This was a realization that I didn’t come to until the end of my second sleepless night. For the three days of the seminar, I let it ride. As a teacher I’d learned that it is sometimes simpler to let some things go. A note from a substitute teacher about how badly my classes acted while I was gone—let it go, they won’t act that way now that I’m here. A ridiculous excuse for why a student is late—let it go, she’s here now and she knows I know. The role play had been a success, students had demonstrated intellectual and academic skill. No one had registered anger or revulsion at his behavior, so why not just let it go?
Sometime during that second sleepless night, I remembered the presentation that the Gay-Straight Alliance had made at the opening faculty meeting. “You would never allow the words nigger or bitch, chink or spic, so why do we allow the word fag?” The student speaking wasn’t using defiant language. No hands on her hips, no fierce look in her eye. Really, she had been asking. “It’s not the students who are using the word you need to worry about,” she continued. “It’s the quiet students in the back of the room who will never reveal themselves by asking you to make it stop.” I realized that, for all my feminist intent, I had allowed sexism space in my classroom.
The next day, I approached several colleagues, both male and female. The general consensus was “Boys will be boys” and “Don’t make a mountain out of a molehill.” I wanted to agree, but I couldn’t.
I knew I needed to approach the issue in a way that didn’t undercut the successful role play we’d had. I was also concerned about isolating José, who certainly wasn’t alone in his compliance with misogynistic stereotypes. I asked myself: Do I engage José alone first, then the whole class? The whole class first, then José individually if needed?

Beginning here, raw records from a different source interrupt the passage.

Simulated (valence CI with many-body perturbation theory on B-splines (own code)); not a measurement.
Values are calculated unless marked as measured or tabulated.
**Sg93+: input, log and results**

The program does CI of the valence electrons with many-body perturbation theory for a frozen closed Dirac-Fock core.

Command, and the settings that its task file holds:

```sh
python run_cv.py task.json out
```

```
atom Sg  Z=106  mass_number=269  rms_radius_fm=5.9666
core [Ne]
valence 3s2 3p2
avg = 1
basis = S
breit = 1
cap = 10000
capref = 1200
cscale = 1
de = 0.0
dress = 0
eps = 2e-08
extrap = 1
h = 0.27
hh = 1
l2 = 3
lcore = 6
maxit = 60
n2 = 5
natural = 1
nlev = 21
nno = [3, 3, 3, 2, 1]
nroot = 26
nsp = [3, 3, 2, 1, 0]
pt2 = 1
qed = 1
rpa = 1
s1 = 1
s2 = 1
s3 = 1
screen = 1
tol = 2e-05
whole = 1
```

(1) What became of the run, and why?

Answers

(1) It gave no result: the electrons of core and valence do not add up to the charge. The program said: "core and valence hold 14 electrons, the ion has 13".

I decided to raise the issue with the Emma Goldman team: Ysenia, Sade, Michael, and José. They agreed to meet me after school and arrived all together in a bustle on a bright Thursday afternoon. They were still excited about their victory. Goldman and like-minded individuals from the 1950s and 2000s had carried the day by arguing that rights and freedoms should never be rolled back. They agreed that fear itself—of other cultures, languages, ethnicities, political systems—was the problem. We discussed the role play for a bit, sharing the most provocative and powerful moments.
The conversation shifted when Ysenia asked, “Do you have the pictures yet?” She was referring to my habit of snapping pictures during role plays and printing them out, one for the student photographed and one for the “museum,” my classroom walls that were covered with years of student photos. I did have the photos, and we spent some time looking at them. In preparation for this discussion, I had removed all but two of the photos of José. When we arrived at the first one, he smiled and the group began to laugh.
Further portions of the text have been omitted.